Closed phofl closed 1 year ago
Maybe we can handle this in a final global optimization pass (like blockwise fusion) that happens after simplify/lower. We would look at all leaves of the graph, identify leaves that can be merged, and then replace those nodes by projections on some common read.
Maybe we can handle this in a final global optimization pass (like blockwise fusion) that happens after simplify/lower.
Right, this is exactly what I had in mind.
I'm hopeful that that isn't too hard
Same here, follow up operations could get a little tricky. Sometimes we remove whole operations if they are referencing columns that are dropped later on. That might make things a little tricky
I think that after we do this pass there's no more simplification/lowering. We've got the final read_parquet calls the rest of the tree will want. We produce these with a single read_parquet call followed by some projections. I think that everything should be smooth past then. Anything I'm missing?
The following is something that I had in mind:
df = read_parquet(...)
df = df.replace(..).fillna(...).astype(...)
df["new"] = df.old != 0
df[["new", "old"]].sum()
We will still end up executing replace
, fillna
and astype
twice on column "old" if we only fuse the read_parquet calls. This isn't as important as I/O right now, but this has the potential to explode if you have longer queries and if you do more of these operations (setitem, concat, merge, ...). The worst case is that you'll end up executing most of your query n times, which makes it worse than the status quo in dask.dataframe.
Edit: The example wasn't ideal to illustrate my point. This gets exponentially worse if we add an operation that blocks projections, e.g.
df = read_parquet(...)
df = df.replace(..).fillna(...).astype(...).dropna()
df["new"] = df.old != 0
...
df[["new", "old"]].sum()
We end up doing df.replace(..).fillna(...).astype(...).dropna()
on the whole DataFrame times the number of setitem calls for example.
I agree with @phofl that this will be tricky to solve "completely, but I'm hopeful that the initial step of tackling IO will be be both tractable and valuable.

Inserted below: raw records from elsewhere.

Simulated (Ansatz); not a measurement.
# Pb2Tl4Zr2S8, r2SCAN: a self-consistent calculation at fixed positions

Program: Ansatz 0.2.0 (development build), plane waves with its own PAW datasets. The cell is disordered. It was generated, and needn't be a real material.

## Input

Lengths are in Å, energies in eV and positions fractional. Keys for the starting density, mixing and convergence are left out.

Regarding the "trickiness", I'm currently looking at a variation on one of your examples:
import dask_expr as dx
import pandas as pd
path = "simple.parquet"
pdf = pd.DataFrame({"x": [0, 1, 2, 3] * 4, "y": range(16), "z": [None, 1, 2, 3] * 4})
dx.from_pandas(pdf, 2).to_parquet(path)
df = dx.read_parquet(path)
df = df.replace(1, 100).fillna(100)
df["xx"] = df.x != 0
df["yy"] = df.y != 0
q = df[["xx", "yy", "x"]].sum()
q.optimize(fuse=False).pprint()
This workflow produces
Sum:
Projection: columns=['xx', 'yy', 'x']
Assign: key='yy'
Assign: key='xx'
Fillna: value=100
Replace: to_replace=1 value=100
ReadParquet: path='simple.parquet' columns=['x'] kwargs={'dtype_backend': None}
NE: right=0
Fillna: value=100
Replace: to_replace=1 value=100
ReadParquet: path='simple.parquet' columns=['x'] kwargs={'dtype_backend': None} _series=True
NE: right=0
Fillna: value=100
Replace: to_replace=1 value=100
ReadParquet: path='simple.parquet' columns=['y'] kwargs={'dtype_backend': None} _series=True
which can ultimately get fused into the same task:
Sum:
Fused(8e8c6):
| Projection: columns=['xx', 'yy', 'x']
| Assign: key='yy'
| NE: right=0
| Fillna: value=100
| Replace: to_replace=1 value=100
| ReadParquet: path='simple.parquet' columns=['y'] kwargs={'dtype_backend': None} _series=True
| Assign: key='xx'
| NE: right=0
| Fillna: value=100
| Replace: to_replace=1 value=100
| ReadParquet: path='simple.parquet' columns=['x'] kwargs={'dtype_backend': None} _series=True
| Fillna: value=100
| Replace: to_replace=1 value=100
| ReadParquet: path='simple.parquet' columns=['x'] kwargs={'dtype_backend': None}
However, it is clear that the slightly-different ReadParquet
operands will result in us reading the same data and calling replace
/fillna
multiple times within that fused task.
It wouldn't be difficult to find/replace overlapping ReadParquet
operations so that the logic looks something like this:
Sum:
Projection: columns=['xx', 'yy', 'x']
Assign: key='yy'
Assign: key='xx'
Fillna: value=100
Replace: to_replace=1 value=100
Projection: ['x']
ReadParquet: path='simple.parquet' columns=['x', 'y'] kwargs={'dtype_backend': None}
NE: right=0
Fillna: value=100
Replace: to_replace=1 value=100
Projection: 'x'
ReadParquet: path='simple.parquet' columns=['x', 'y'] kwargs={'dtype_backend': None}
NE: right=0
Fillna: value=100
Replace: to_replace=1 value=100
Projection: 'y'
ReadParquet: path='simple.parquet' columns=['x', 'y'] kwargs={'dtype_backend': None}
In this case, we would avoid redundant IO operations (all IO tasks will have the same name and therefore correspond to the same task name), but we would still end up repeating the Fillna(Replace(df['x']))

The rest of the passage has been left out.